The Atiku team led by Dr. Livy Uzoukwu (SAN) at the Presidential Elections Petitions Tribunal (PEPT) gave their final address on August 14, in response to the final address by Chief Wole Olanipekun (SAN), lead counsel representing President Muhammadu Buhari of the All Progressives Congress (APC). In a 43-page final address presented to the Justice Mohammed Garba-led panel, Atiku prayed that the court declare him the winner of the 2019 presidential election.

In a case where Atiku’s legal team had called in 62 witnesses while supporting same with a plethora of paper trails as well as video evidence to prove their claim, Buhari’s team quit calling any more witnesses immediately one of their witnesses, General Paul Tarfa, who was also Buhari’s mate in the Army, contradicted one of the major assertions of the defense team.
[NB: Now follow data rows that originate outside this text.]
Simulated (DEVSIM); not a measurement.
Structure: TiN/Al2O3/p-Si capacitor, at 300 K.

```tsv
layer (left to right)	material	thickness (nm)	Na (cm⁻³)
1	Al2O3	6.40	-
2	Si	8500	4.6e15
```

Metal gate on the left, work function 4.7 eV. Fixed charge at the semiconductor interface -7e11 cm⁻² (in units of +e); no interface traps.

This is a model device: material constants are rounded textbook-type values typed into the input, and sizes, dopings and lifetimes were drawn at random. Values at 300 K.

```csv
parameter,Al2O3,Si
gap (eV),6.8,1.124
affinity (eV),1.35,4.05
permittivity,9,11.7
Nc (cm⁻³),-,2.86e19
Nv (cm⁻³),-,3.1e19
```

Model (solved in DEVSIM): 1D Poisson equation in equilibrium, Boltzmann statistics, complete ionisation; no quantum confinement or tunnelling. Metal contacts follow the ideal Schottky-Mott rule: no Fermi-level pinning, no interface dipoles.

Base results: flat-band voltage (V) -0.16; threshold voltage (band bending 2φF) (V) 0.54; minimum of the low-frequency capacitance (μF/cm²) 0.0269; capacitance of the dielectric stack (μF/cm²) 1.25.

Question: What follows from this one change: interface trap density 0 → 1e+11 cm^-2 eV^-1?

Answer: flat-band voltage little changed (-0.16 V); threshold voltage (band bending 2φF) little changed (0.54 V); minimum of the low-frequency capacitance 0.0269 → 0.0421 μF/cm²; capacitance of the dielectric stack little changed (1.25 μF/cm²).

While citing reasons such as wrongful collation of the results in 11 states (Bauchi, Borno, Gombe, Jigawa, Kaduna, Kano, Katsina, Kebbi, Niger, Yobe, and Zamfara), among others, Uzoukwu submitted that a correct computation of the poll results would give Atiku a lead margin of 222,332 votes over President Muhammadu Buhari. They contend, based on the figures stated on the unaltered Form EC8A where results on each polling are stated and signed by party agents, that Atiku scored 9,426,082 votes as against Buhari’s 9,203,750. Uzoukwu and his team are also claiming that similar computational errors and statistical discrepancies were observed on Forms EC8A (polling unit collation sheets) and Forms EC8B (ward collation sheets) consequently providing more ground for their case to the extent that the services of a forensic statistician was engaged to identify the errors in the final result declared by INEC.

The Atiku legal team is also depending on the strength of the assertion that Buhari did not have the minimum educational qualification of a secondary school leaving certificate to contest the elections as the results he presented in a sworn affidavit to INEC contrasted with what he obtained at the last minute from Cambridge University as a Declaration of Result. The Middle School in Katsina which Buhari also claimed to have attended is reported to have been abolished in the Northern Region of Nigeria as of 1953. The tribunal’s hands may be tied in pronouncing a verdict of perjury in this case.

As the 5-man panel tribunal has now been adjourned till August 21 to hear a final argument from the petitioner (Atiku’s legal team) and the respondents (INEC and Buhari’s legal teams), there are signs that it may as well have reserved its judgment already for the same day. The tribunal judges may also want to alternatively delay announcement of a date of final judgment but this still has to fall within the tribunal deadline/expiry date of mid-September.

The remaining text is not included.